DIN5480 spline, measurement over balls calculation

[Luke4b]

I've been working through the spline design example given in DIN5480-1 (120 x 3 x 38 x 9H 8f) but using the calculations given in Table 9 of 5480-15 I am struggling to match the measurement over balls values given in DIN5480-1 Fig6.

I'm assuming that values for e/s should be substituted for emin/max and smin/max to generate the upper and lower bounds.

Working through step by step for M1min:

Factor A = 1
inv a = 0.05375
Factor B = 0.054213 (external spline so s/d being smin(6.180/114))
invBETA = 0.086064
BETA = 5119.923 (V iterated to 89.3595)
M1 = 570.255

In the DIN5480-1 Fig 6, the distance should be 126.017, which makes a lot more sense on a 120mm diameter shaft!


edit:
Digging around a bit I've come across: This thread wherein the poster calculates these measurements using some different calculations in 5480-2 (which unfortunately I do not have). If there is a more simple method in 5480-2, what is the purpose in the method from 5480-15?

 

[spigor]

If your invBeta is 0.086064 then your Beta is 34.611327909590942 degrees - calculated with this:

https://keisan.casio.com/exec/system/13740457438197

In 5480-2 there are tables with over balls measurements with scale factors for each spline connection. You just take a reference measurement from the table and calculate the upper and lower limits simply by multiplying the tooth thickness deviations by a scale factor from the table.

 

[Luke4b]

Thanks, that helps highlight whereabouts in the calculation I've gone wrong.

I was calculating Beta with an implementation of the basic program in the standard written in VBA. I've actually iterated this by hand for the first 6 or so iterations to double check I'm getting the expected results too. My VBA takes 740 iterations to run.

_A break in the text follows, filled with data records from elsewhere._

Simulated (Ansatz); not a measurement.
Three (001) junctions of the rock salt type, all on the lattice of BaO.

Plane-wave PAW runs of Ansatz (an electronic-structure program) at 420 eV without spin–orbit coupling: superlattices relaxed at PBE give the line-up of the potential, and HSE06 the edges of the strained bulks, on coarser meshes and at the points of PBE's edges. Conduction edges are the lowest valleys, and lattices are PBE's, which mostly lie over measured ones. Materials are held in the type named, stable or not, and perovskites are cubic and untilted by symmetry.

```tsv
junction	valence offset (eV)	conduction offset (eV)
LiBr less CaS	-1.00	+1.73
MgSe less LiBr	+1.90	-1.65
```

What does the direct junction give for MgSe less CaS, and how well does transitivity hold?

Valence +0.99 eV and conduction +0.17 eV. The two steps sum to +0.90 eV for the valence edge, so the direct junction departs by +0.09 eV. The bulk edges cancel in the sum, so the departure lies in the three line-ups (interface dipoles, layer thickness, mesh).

Sub calcBETA(Bref As Range, Betaref As Range, iters As Range)

    Dim V As Double
    Dim B As Double
    Dim BETA As Double
    Dim A As Double
    Const pi = 3.14159265358979
    
    B = Bref.Value
    V = 0.5

line40:
    A = 1 / Tan(V * (pi / 180)) - 1 / (V + B)
    If Abs(A) > 0.000001 Then
        V = A + V
        GoTo line40
    End If
        
    BETA = (A + V) * 57.29577951
    
    Betaref.Value = BETA
    
End Sub

edit:
So if I remove *(pi/180) from the calculation, so I'm working in radians rather than degrees, the calculation for the external spline works.
If I do so though then the calculation for the hub internal spline breaks dramatically.

Step by step of the hub calculation:

Factor A = 1
inv a = 0.05375
Factor B = -355.628 (external spline so (pi· m -e)· d (using emin 6.305, -d because it's a hub))
invBETA = -355.545
BETA = 90.16187 (V iterated to 1.57362 in 4 iterations)
M1 = -34951.9

Definitely something fishy here. I can't help but think the problem is Factor B, but I'm blind to what I'm doing wrong here.

 

[spigor]

Is this now a math or programming problem, because if so it does not belong here?
I don't think you should work any negative values when calculating the angles from their involutes, because it violates their physical meaning. So you should use (pi*m - e)*d and it should be a positive value.

 

[Luke4b]

Not a programming problem. The program runs fine, it's just a representation of the maths (as it's an iterative problem).

Using positive values for d I get a positive value of Factor B:

Factor B = (pi*m -e)*d = (pi* 3 - 6.305) * 114 = 355.6547
invBETA = 355.7112 (or 355.8175 if I swap the sign from negative to positive for d).

this still gives me a BETA value of 89.84 which then gives me M2 of 34637.68.

 

[spigor]

89.84 degrees, huh? I see that the physical meaning is not much of a concern to you.
Looking at the equations I can see it should be Factor B = (pi*m - e)/d = -0.027366473 A factor can be negative.
z = -38
d = -114
invBeta = 0.055881513 This must be positive.
Beta = 30.36083688 degrees
M2 = 109.1682948

 

[Luke4b]

Thank you very much, that has fixed it.

I'm not sure where (pi·m -e)/d comes from though, that table 9 in DIN5480-15 definitely states (pi·m-e)·d

I'm not sure what the physical meaning of BETA is, but had imagined it was suppose to be around 30 (the pressure angle) and suspected that was the cause of my problem.

 

[spigor]

Like I commented, I took a look at the equations and saw it, because:
m*Pi = pitch
s + e = pitch
so (m*Pi -e) is really s
s/d is half angle in radians
so it should be (m*Pi -e)/d
This is a clear error in the standard.
If you invested a considerable amount of time in learning what the physical meaning of different stuff is, then you should even be able to make things like solving puzzles on this forum.